Act 151, which originated as Senate Bill 1, enacts “C.J.’s Law” which makes hit-and-run accidents that result in serious injury a felony. Prior to this law, the charge carried a maximum five-year sentence. The penalty is now increased up to 10 years.
The legislation is named for Charlie E. Jones, 23, known as C.J. to family and friends. Jones was walking along Piedmont Road in Cobb County on January 24, 2009, when authorities said a driver hit him and left the scene. Seriously injured, Jones was lying in the roadway when another car ultimately struck and killed him. The second driver stayed to report the accident.
A crash is generally classified as a hit-and-run when at least one person involved in the incident flees the scene before offering sufficient information or aid to the other parties involved or fails to report the crash. Due to the rise in hit and runs in the state and throughout the country Georgia lawmakers are pushing for tougher sentences. “CJ’s Law” is widely supported by Georgia district attorneys.
According to a study released by the AAA Foundation for Traffic Safety Deaths, hit-and-run crashes in the United States are now at an all-time high. It has been reported that 2049 people (72 in Georgia) were killed by hit-and-run crashes in 2016, which is a 62 percent increase from 2009, the last year in which a downward trend was recorded. The AAA study found that 65 percent of fatal hit-and-run collisions were pedestrians or cyclists and that almost 20 percent of all pedestrian deaths over the last decade were caused by hit-and-run crashes, compared to 1 percent of driver fatalities.

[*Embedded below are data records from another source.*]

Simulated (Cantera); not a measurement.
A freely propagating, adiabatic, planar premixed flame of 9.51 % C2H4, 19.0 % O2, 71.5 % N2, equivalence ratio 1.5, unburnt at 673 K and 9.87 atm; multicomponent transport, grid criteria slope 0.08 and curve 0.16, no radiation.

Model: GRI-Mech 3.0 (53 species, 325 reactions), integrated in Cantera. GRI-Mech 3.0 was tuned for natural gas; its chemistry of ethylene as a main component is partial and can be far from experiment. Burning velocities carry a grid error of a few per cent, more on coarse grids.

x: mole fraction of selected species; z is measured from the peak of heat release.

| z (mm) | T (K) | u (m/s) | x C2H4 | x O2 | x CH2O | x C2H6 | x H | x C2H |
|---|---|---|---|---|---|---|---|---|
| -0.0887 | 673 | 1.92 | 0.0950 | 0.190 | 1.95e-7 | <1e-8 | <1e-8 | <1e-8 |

Georgia ranked fourth in the U.S. for most fatal hit-and-run crashes. In 2017, 260 pedestrians were killed on state roads, up from 232 in 2016. The 260 deaths were double the number killed in 2011, according to the Georgia Department of Transportation (GDOT). Fulton and DeKalb counties lead the state for the most fatal wrecks involving pedestrians, according to U.S. Department of Transportation statistics. In Georgia, 133 pedestrians were killed on roads during the first half of 2018, the report projects. That’s a 32 percent increase compared to the first half of 2017.
The number of pedestrians killed on U.S. roads in 2018, was the highest it has been since 1990, with 32 more Georgia deaths recorded last year than 2017, according to a projection released by the Governor’s Highway Safety Association (GHSA). The report estimates that 6,227 pedestrians were killed on U.S. roads in 2018.
The AAA study found that hit-and-run crashes involving pedestrians are most likely to occur between midnight and 4 a.m., when suspects are more likely to escape unseen; on roads with lower speed limits, where pedestrians are most likely to cross; and in areas with heavy foot traffic. Fatal pedestrian accidents happen most often in urban or suburban areas, are outside of intersections, and are on busy roads designed mainly to funnel vehicle traffic toward freeways. Crashes were increasingly likely to involve SUVs and high-horsepower vehicles. Although inclement weather was not found to be a causal effect in the increase of hit and runs, drivers are encouraged to cut their speeds, be more vigilant and exercise safety precautions by making sure headlights are on.
The suspected causes of the rise in hit-and-runs varies. Some say improvements in road design, vehicle design and lighting and speed limit enforcement all have a role to play in addressing the issue. Other factors include population growth, the amount of time people spend walking and the shift in car sales from passenger cars to light trucks, which cause “more severe pedestrian impact than cars,” the GHSA report says. Yet another possible factor named in the report is smartphone use though the report notes there isn’t enough evidence to link the increase in smartphone use with the increase in pedestrian deaths. Pedestrian crashes have been blamed on a pedestrian mistake, such as not using a crosswalk when one is available.
AAA said drivers can avoid hit-and-run crashes by being aware of their surroundings, yielding to crossing pedestrians even if they’re not in designated crosswalks and giving cyclists “plenty” of space when passing them on the road. Should drivers get involved in a crash with a pedestrian or cyclist, they should stay on the scene, call 911 and offer any aid possible.